Published Feb 14, 1996

We sought to control the European corn borer in field corn with timed releases of trichogramma wasps. Our experiment was conducted on two one-acre plots with the assistance of Iowa State University entomologists. Our goal was to control the corn borer without using chemicals.

Michigan State University research indicated a 78 percent reduction of European corn borer larvae with the release of trichogramma wasps (Orr and Landis, 1993). Chemical control of the corn borer was less effective: Dipel, 34% reduction; Pounce, 65% reduction; Lorsban, 66% reduction.

The first step in the experiment was to acquaint those involved with the life cycle and effectiveness of the wasps. We hosted a meeting of three neighboring farms and the staff of our own farm early in the 1995 growing season. We involved other farmers in this meeting to expand the public awareness and understanding of integrated pest management. Staff from the Practical Farmers of Iowa and the ISU Department of Entomology led the meeting.

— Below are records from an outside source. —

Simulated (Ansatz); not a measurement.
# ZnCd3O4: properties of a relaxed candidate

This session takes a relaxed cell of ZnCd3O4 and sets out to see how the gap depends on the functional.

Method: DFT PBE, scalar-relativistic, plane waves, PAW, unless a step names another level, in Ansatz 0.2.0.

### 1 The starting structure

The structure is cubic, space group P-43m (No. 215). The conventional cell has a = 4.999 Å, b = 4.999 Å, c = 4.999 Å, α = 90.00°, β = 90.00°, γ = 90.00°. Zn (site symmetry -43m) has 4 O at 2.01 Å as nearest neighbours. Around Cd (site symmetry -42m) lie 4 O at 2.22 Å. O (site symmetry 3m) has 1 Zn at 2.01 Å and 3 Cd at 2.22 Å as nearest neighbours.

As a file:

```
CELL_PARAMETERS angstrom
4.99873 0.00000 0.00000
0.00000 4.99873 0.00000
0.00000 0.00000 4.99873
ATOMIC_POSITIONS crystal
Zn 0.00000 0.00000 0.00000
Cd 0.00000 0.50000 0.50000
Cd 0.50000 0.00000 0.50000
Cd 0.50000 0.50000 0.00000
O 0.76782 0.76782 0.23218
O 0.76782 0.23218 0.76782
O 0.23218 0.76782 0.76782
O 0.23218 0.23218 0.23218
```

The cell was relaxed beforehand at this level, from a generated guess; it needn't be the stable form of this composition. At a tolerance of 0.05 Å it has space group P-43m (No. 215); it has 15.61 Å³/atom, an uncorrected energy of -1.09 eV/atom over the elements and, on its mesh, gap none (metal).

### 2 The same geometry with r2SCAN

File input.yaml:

The ISU entomologists scouted fields to locate plots which offered the possibility of corn borer infestation. Once identified, the plots were flagged (marked) for eventual release of wasps. Scouting was later done to determine if enough larvae were present to warrant the first release of the wasps. Fortunately for the farmer but unfortunately for the entomologists there were never enough larvae spotted to trigger a release of wasps.

The experiment was a success in that it highlighted the value of scouting for pests and provided the opportunity to broaden local awareness of integrated pest management. The trial was reviewed at our July 13, 1995 field day with an attendance of nearly 100 persons.